Trump's move aims to restructure US trade relationships in place since post-World War II

Last updated:
Jay Hilotin, Senior Assistant Editor and Vijith Pulikkal, Assistant Product Manager
4 MIN READ
US President Donald Trump delivers remarks on reciprocal tariffs as US Secretary of Commerce Howard Lutnick holds a chart during an event in the Rose Garden entitled "Make America Wealthy Again" at the White House in Washington, DC, on April 2, 2025.
US President Donald Trump delivers remarks on reciprocal tariffs as US Secretary of Commerce Howard Lutnick holds a chart during an event in the Rose Garden entitled "Make America Wealthy Again" at the White House in Washington, DC, on April 2, 2025.
AFP

Imagine you have a friend who trades snacks with you. If your friend gives you one cookie but asks for two in return, that wouldn’t feel fair, right?

A reciprocal tariff is like making the trade equal — if your friend charges you two cookies, you do the same to them. 

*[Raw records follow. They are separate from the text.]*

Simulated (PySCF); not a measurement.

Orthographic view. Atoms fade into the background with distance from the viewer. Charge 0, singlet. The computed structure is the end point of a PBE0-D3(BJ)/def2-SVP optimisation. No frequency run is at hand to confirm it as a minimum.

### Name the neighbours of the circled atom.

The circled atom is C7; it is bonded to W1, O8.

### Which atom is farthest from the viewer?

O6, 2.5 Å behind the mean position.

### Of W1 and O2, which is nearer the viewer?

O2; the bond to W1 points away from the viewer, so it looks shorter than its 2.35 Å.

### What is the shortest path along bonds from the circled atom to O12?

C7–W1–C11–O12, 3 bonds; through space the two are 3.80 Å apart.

In real life, countries trade goods instead of snacks. If another country puts a tax on US products, the US might add the same tax on their goods. This is meant to make trade fair.

Also Read: Trump tariffs wipe out $2 trillion from US stock market

Trump’s move marks major shift

​But sometimes it can lead to arguments, just like with snacks.

Starting April 2, 2025, US President Donald Trump announced a series of sweeping tariffs aimed at restructuring the United States' trade relationships. 

These measures include a universal 10 per cent tariff on all imports and higher, targetted "reciprocal tariffs" on specific countries based on their trade practices.

Also Read: Trump's tariffs trigger global market meltdown: How, why?

What are reciprocal tariffs?

Reciprocal tariffs are designed to “mirror” the tariffs that other countries impose on US goods. 

The aim: encourage trading partners to lower their tariffs.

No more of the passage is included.